What If? 10th Anniversary Edition
What If? • Book 1
by Randall Munroe
Why You'll Love This
Randall Munroe answers questions no one should bother answering — with actual physics, actual math, and actual consequences that will make you laugh out loud.
- Great if you want: science that's rigorous and absurd in equal measure
- The experience: breezy and episodic — perfect for reading in short bursts
- The writing: Munroe's deadpan precision turns catastrophic scenarios into dry comedy
- Skip if: you want narrative — this is essays, not a book you follow
About This Book
What happens when you take the most absurd hypothetical questions imaginable — a baseball pitched at 90% the speed of light, a mole of moles, a robot apocalypse — and answer them with genuine scientific rigor? You get a book that somehow makes radiation physics and fluid dynamics feel like the funniest things you've ever encountered. Randall Munroe, creator of the webcomic xkcd, has built a reputation for treating ridiculous premises with complete seriousness, and that commitment is exactly what gives this collection its strange, addictive power. The stakes aren't emotional in any conventional sense — nobody's heart breaks here — but there's something genuinely thrilling about watching careful thinking collide with spectacular chaos.

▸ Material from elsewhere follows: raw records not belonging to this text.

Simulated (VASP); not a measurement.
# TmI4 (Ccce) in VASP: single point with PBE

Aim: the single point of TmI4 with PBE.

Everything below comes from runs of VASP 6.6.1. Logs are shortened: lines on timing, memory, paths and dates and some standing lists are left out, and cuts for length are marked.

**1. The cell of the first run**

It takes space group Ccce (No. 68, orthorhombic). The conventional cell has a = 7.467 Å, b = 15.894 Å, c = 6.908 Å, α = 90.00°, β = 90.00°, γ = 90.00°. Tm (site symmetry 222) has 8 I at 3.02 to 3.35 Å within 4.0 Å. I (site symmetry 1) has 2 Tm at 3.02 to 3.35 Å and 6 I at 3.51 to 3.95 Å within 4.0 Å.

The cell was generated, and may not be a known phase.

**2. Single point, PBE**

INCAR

What makes reading this so satisfying is Munroe's voice: dry, precise, and deadpan in a way that earns its laughs through accuracy rather than exaggeration. His stick-figure illustrations aren't decoration — they're part of the argument, clarifying concepts that prose alone would struggle to land. The book moves between questions at a brisk pace, each self-contained enough to dip into anywhere, yet the cumulative effect is surprisingly coherent. This anniversary edition is a reminder that good science writing doesn't have to choose between being correct and being delightful.